Google is addressing brands’ concerns about ads appearing adjacent to content not aligned with their values on YouTube. According to The London Times, more than 250 marketers have suspended advertising on YouTube due to concerns their ads might appear next to videos promoting terrorism and hate—a loss amounting to hundreds of millions of dollars.

Parent company Google is reassuring YouTube advertisers, a cornerstone of its business, that they’re listening and addressing their concerns.

As the largest seller of advertising on the internet, its ad business generated $22.4 billion in Q4 2016, or about 85 percent of the total revenue in the period by Google’s parent company, Alphabet. Search advertising is still its primary source of revenue, reports Kantar Media via The New York Times.

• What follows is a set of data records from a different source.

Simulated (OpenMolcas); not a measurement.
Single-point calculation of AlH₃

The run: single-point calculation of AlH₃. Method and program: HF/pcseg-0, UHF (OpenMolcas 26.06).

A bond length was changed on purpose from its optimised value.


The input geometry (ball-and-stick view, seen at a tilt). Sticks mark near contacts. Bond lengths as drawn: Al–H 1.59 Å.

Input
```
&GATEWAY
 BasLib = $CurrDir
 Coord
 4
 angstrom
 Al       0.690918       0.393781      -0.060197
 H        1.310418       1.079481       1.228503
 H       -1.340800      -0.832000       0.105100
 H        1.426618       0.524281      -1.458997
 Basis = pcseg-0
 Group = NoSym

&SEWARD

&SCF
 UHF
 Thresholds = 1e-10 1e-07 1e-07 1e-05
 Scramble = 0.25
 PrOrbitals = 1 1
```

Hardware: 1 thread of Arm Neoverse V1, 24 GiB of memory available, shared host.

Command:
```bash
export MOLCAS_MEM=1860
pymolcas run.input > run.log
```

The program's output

Matthew Brittin, Google’s president for Europe, Middle East and Africa, quickly announced that new safety measures were being implemented. Google Chief Business Officer Philipp Schindler has promised that the company would change the default settings for ads so they appear on content that meets higher brand safety standards which will make it easier to exclude certain sites.

Google Europe acknowledged in a blog post titled “Improving Our Brand Safety Controls,” that “With millions of sites in our network and 400 hours of video uploaded to YouTube every minute, we recognize that we don’t always get it right. In a very small percentage of cases, ads appear against content that violates our monetization policies. We promptly remove the ads in those instances, but we know we can and must do more.”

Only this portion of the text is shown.